Sector: Real Estate
SUMMIT HOTEL PROPERTIES REIT INC · Meeting: May 20, 2026
Directors FOR
1
Directors AGAINST
7
Say on Pay
FOR
Auditor
FOR
Election of Eight Directors
Against Analysis
Dr. Hanson has served since 2011, giving him full accountability for the 3-year period during which Summit's stock fell 25.3% while the ^FNER (FTSE NAREIT All Equity REITs Index) rose 9.8% — a gap of 35.1 percentage points that exceeds the 30-point threshold for companies with negative absolute returns; the 5-year record (-50.2% vs. benchmark) confirms this is sustained underperformance, not a temporary dip, so no mitigant applies.
Mr. Jones has served since 2014 and bears full accountability for the 3-year underperformance period; Summit's stock declined 25.3% while the ^FNER (FTSE NAREIT All Equity REITs Index) gained 9.8%, a gap of 35.1 percentage points that exceeds the 30-point trigger for companies with negative absolute returns, and the 5-year record (-50.2%) shows this is not a brief dip, eliminating the longer-track-record mitigant.
Mr. Kay has served since 2014 and is fully accountable for the 3-year period in which Summit's shares fell 25.3% against a 9.8% gain for the ^FNER (FTSE NAREIT All Equity REITs Index), a 35.1-point gap exceeding the 30-point threshold; the 5-year return of -50.2% against the same benchmark confirms persistent, not transient, underperformance.
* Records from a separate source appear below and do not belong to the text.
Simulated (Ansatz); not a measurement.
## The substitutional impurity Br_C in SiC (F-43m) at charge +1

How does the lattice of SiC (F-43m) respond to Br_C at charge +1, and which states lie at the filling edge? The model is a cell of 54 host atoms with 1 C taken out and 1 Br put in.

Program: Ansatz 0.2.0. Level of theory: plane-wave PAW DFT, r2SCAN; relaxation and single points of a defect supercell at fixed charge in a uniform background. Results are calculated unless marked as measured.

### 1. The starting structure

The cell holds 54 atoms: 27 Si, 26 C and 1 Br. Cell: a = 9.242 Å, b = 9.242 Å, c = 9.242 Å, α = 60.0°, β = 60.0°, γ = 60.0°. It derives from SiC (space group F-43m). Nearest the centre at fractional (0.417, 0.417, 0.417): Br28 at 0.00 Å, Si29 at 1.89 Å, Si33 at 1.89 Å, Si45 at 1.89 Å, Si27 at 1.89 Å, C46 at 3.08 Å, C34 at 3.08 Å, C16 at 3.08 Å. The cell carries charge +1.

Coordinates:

Ms. Belouizdad Porter joined in May 2021, which is more than 24 months before the current evaluation, meaning she is not exempt from the TSR trigger; Summit's stock fell 25.3% over three years while the ^FNER (FTSE NAREIT All Equity REITs Index) gained 9.8%, a 35.1-point gap exceeding the 30-point threshold, and the 5-year record (-50.2%) removes the mitigant that would apply if recent underperformance contradicted a longer positive track record.
Mr. Stanner has served as CEO and director since January 2021, well beyond the 24-month exemption window, and as the chief executive he bears primary responsibility for the company's stock performance; Summit's 3-year price return of -25.3% trails the ^FNER (FTSE NAREIT All Equity REITs Index) by 35.1 percentage points — above the 30-point trigger for companies with negative absolute returns — and the 5-year return of -50.2% versus the same benchmark confirms sustained, not transient, underperformance; this director-level vote is independent of the Say on Pay assessment.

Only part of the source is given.